Although suitable for many purposes, conventional MIOS and MNOS memory structures suffer from many difficulties. The principles of the present invention are directed toward improved memory structures and improved methodologies for constructing such memory structures.
SUMMARY OF THE INVENTION
In accordance with the principles of the present invention, the invention includes structures and method for forming improved semiconductor memory structures. One embodiment uses a dielectric stack formed over a channel region of a semiconductor substrate. The dielectric stack includes a layer of electron trapping material that operates as a charge storage center for memory devices. A gate electrode is connected with the top of the dielectric stack. In various embodiments the electron trapping material forms a greater or lesser portion of the dielectric stack.
The invention includes a method embodiment for forming a memory device. The method involves providing a semiconductor substrate and forming a gate stack over a channel region of the substrate. The gate stack is formed such that the gate stack includes a layer of electron trapping material. A gate electrode is then formed connected with the gate stack.
Further embodiments include dielectric stacks having more than one dielectric layer. Moreover, in some embodiments the various dielectric layers can be comprised of different dielectric materials.
These and other aspects of the invention will be disclosed in greater detail in the following detailed description.
BRIEF DESCRIPTION OF THE DRAWINGS
The following detailed description will be more readily understood in conjunction with the accompanying drawings, in which:
FIG. 1 is a simplified figurative depiction of a conventional MIOS memory cell.
FIG. 2 is a simplified schematic cross-sectional view of a memory device in accordance with the principles of the present invention.
FIGS. 3(a) and 3(b) are simplified schematic cross-sectional views of a portion of a semiconductor substrate showing aspects of alternative memory device configurations in accordance with the principles of the present invention.
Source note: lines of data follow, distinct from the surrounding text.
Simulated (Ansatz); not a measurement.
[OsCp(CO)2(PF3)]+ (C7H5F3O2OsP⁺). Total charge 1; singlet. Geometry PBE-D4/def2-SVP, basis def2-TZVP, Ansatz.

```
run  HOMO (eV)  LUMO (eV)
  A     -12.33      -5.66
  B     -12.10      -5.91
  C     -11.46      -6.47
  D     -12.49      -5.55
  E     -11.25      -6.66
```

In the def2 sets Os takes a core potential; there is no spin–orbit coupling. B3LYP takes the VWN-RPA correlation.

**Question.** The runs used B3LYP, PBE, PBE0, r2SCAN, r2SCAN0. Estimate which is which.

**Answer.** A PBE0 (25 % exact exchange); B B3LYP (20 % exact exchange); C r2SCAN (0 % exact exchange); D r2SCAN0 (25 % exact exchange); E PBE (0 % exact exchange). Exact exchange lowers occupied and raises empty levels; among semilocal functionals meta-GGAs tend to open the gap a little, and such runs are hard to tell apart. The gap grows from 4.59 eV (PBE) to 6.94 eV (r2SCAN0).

FIG. 4 is a simplified schematic cross-sectional view of a portion of a semiconductor substrate showing aspects of another alternative memory device implementation in accordance with the principles of the present invention.
FIG. 5 is a simplified schematic perspective view of a semiconductor integrated circuit die having one of the memory device embodiments formed thereon in accordance with the principles of the present invention.